Please always specify versions when reporting such things.
Thank you.

Apologies for not mentioning the versions.

Here are the following version I am using

Druid : 0.14.0-incubating

Spark : 2.11-2.4.0

Datasketches(sketches-core) - 0.10.0

Do your estimates or nominal entries appear to be wrong?
Could you print a sketch that seems to be wrong?

I am not saying that the sketches are wrong, instead I am not getting the results I expect. This is the sample sketch which I printed through my spark application.

DirectCompactOrderedSketch SUMMARY:

Estimate : 10494.730936959068
Upper Bound, 95% conf : 10755.755191550894
Lower Bound, 95% conf : 10239.986700986667
Theta (double) : 0.39029109222564295
Theta (long) : 3599799946267503701
Theta (long) hex : 31f50efa83beac55
EstMode? : true
Empty? : false
Array Size Entries : 4096
Retained Entries : 4096
Seed Hash : 93cc

END SKETCH SUMMARY

Here the estimate is right, but when I ingest this data in druid, and when I query in druid, I get the result as 4096(if the actual estimate is less than 4096, then I get the right estimate, whenever it’s more than 4096 I get the result as max 4096).
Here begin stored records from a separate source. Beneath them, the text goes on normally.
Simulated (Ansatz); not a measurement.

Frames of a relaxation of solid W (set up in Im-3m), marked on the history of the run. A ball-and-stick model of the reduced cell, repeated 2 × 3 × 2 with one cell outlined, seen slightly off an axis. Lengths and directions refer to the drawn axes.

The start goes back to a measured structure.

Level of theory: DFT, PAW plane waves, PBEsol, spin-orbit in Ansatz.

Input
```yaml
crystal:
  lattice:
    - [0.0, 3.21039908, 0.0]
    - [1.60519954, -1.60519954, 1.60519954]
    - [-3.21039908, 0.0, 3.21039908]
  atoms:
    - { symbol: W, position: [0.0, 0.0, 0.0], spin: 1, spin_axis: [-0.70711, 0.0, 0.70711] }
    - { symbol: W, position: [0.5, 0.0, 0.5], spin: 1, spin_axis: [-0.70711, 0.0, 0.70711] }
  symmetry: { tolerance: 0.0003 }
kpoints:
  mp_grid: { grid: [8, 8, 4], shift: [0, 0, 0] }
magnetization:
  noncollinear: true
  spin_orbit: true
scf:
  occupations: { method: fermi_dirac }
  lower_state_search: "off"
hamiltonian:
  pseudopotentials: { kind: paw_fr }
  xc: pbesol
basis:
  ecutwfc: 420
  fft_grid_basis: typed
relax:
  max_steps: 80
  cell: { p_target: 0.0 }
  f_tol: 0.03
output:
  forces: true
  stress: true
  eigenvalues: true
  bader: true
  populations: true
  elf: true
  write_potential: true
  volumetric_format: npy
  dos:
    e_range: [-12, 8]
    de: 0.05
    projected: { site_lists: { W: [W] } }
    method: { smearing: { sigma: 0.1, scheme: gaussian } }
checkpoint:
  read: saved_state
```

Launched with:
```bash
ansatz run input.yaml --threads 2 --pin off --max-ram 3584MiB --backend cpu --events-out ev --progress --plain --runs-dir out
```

I am suspecting since the sketch summary printed by my spark application has array size & retained entries as 4096, is this why I am getting the max estimate as 4096 in druid. I am actually very new to both druid and datasketches, so my knowledge is very limited and so my assumptions can be very naive here.

Please suggest why I am not getting proper estimates when querying data from druid.

When ingesting data are you setting nominal entries value…can you post ingestion spec

No I am not setting nominal entries value or sketch size anywhere. Below is my ingestion spec.

{
“type”: “index”,
“spec”: {
“dataSchema”: {
“dataSource”: “spark29may”,
“parser”: {
“type”: “string”,
“parseSpec”: {
“format”: “tsv”,
“columns”: [
“ts”,
“seg”,
“thetaS”
],
“dimensionsSpec”: {
“dimensions”: [
{
“name”: “seg”,
“type”: “long”
}
]
},
“timestampSpec”: {
“column”: “ts”,
“format”: “posix”
}
}
},
“metricsSpec”: [
{
“name”: “uniq_user”,
“type”: “thetaSketch”,
“fieldName”: “thetaS”,
“isInputThetaSketch” :true
}
],
“granularitySpec”: {
“type”: “uniform”,
“segmentGranularity”: “day”,
“queryGranularity”: “minute”,
“rollup”: true
}
},
“ioConfig”: {
“type”: “index”,
“firehose”: {
“type”: “local”,
“baseDir”: “/root/himanshu/”,
“filter”: “thetaSketchResult29May”
},
“appendToExisting”: false
},
“tuningConfig”: {
“type”: “index”,
“maxRowsPerSegment”: 5000000,
“maxRowsInMemory”: 25000,
“forceExtendableShardSpecs”: true
}
}
}

In my above spec “thetaSketchResult29May” is the file containing thetaSketch(“thetaS” column) computed by my Spark Application using datasketches library.

Would it be possible to try with the latest version of Druid?
https://github.com/apache/incubator-druid/releases/tag/druid-0.14.2-incubating

can you please try with setting size. Refer to page https://druid.apache.org/docs/latest/development/extensions-core/datasketches-theta.html

Hi Anuj,

I tried setting the size in ingestion spec as well as in my query json. But results were same.

Hi Alexander,

Is there any issue related to this with this specific version I am using?

Hey AlexanderI used druid-0.14.2-incubating. Still my results are capped at 4096

I also tried timeseries query, the results are coming fine. But things are going for a toss when I run groupBy queries.

Is there any issue related to this with this specific version I am using?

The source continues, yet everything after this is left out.